|Past Evelyn Thurman Award Winners||Evelyn Thurman Award Home|
Known to countless thousands of Kentucky school children as Mizz Thurman, Evelyn began turning kids on to reading from her very first teaching assignment in Simpson County schools in 1951. A native of Burkesville, Kentucky, she was born in 1921. In 1946 she obtained a Diploma in Bookkeeping from the Bowling Green Business University. Five years later she received an A.B. from Asbury College in Wilmore, Kentucky. While teaching in Simpson County and Franklin elementary schools, she enrolled at George Peabody College in Nashville, from where she received an M.A. in Library Science in 1962. In between, she pursued her interest in all things international by teaching for the Defense Department in schools in Japan, from 1954-1956; Germany, 1957-1959; and Bermuda, 1965-1966.

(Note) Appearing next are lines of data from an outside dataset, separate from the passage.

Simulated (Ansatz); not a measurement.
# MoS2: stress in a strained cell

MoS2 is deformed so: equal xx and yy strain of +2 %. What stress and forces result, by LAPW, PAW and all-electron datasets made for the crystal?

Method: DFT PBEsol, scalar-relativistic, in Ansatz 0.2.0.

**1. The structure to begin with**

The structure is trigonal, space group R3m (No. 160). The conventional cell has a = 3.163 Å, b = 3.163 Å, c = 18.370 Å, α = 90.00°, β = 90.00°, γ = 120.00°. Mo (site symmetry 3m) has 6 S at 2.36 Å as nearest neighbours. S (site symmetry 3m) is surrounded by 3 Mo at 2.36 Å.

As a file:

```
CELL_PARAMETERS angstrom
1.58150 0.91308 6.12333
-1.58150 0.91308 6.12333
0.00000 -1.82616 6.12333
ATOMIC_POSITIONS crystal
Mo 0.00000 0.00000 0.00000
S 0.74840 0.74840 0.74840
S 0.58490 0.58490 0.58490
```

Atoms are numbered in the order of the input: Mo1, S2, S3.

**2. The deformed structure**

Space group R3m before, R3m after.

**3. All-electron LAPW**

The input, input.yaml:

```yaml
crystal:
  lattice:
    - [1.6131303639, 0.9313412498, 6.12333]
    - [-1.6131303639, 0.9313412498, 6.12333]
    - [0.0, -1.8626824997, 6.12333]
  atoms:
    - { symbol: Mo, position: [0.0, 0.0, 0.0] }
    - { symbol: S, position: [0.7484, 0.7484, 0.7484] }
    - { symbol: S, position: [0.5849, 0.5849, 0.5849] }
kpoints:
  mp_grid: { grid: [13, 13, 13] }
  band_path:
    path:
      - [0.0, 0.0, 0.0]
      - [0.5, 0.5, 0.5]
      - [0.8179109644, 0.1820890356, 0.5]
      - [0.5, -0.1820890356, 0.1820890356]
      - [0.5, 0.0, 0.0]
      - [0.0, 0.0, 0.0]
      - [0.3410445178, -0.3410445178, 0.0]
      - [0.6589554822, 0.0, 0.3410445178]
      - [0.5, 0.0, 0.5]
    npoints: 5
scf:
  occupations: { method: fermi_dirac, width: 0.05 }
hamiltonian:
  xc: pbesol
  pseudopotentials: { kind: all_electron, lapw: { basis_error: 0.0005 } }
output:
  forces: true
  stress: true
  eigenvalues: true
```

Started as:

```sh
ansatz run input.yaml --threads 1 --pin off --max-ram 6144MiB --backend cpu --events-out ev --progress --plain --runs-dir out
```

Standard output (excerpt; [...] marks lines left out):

Her career as a librarian began with a stint at Fort Knox High School from 1962 to 1965. In 1966 she joined the library faculty at Western Kentucky University serving in a variety of positions as General Reference Librarian and Juvenile Bibliographer. In 1984 she became the first librarian to win the University Public Service Award. In 1988 she was promoted to Professor in recognition of outstanding teaching, public service and research. In 1989 she received the Sara Elizabeth Tyler Merit Award for outstanding service to the profession of librarianship. In a letter of October 25, 1989, Sara Tyler commenting on her award wrote: “I express my appreciation to you for your creative writing, your sharing of time and experiences with many groups, and your aggressive persistence in getting things done.” A former student of hers wrote that same year “in his acceptance speech for Nobel Prize–John Steinbeck said that in your lifetime you’ll probably have only two or three teachers that will shape your history. You have been one of mine!”
For most of her career at WKU, Evelyn taught courses in Children’s and Young Adult Literature and Storytelling for the Library Media Education program in the College of Education. By all accounts, she was an extraordinary teacher. A student from her 1981 LME 411 class wrote: “this course has been the highlight of my time spent at Western.” Said another: “I will be half finished my Master’s this summer and this has been the first course I feel to really benefit me.” Another student in a LME 288 class commented: “this is the most enjoyable class I’ve ever had.”
Evelyn’ s success as a teacher was enhanced by her love of research. She developed a passion for the stories of Laura Ingalls Wilder. After several research grants she visited all of the many sites where the Ingalls or Wilder family had lived and wrote about it in her Ingalls-Wilder Homesites, which went through six editions and was a bestseller at Wilder museums in Minnesota and Wisconsin. She published five other books including: Little Houses on the Prairie with Search and Find the Word Puzzles, The Canary Who Wants to Talk, Christmas in Kentucky With Little Bernel, A Pioneer Civil War Story for Molly and Ben, and Rebecca Caudill: Kentucky Author. She wrote hundreds of reviews of children’s books for the Bowling Green Daily News and other regional papers and was a frequent writer for the Franklin Favorite.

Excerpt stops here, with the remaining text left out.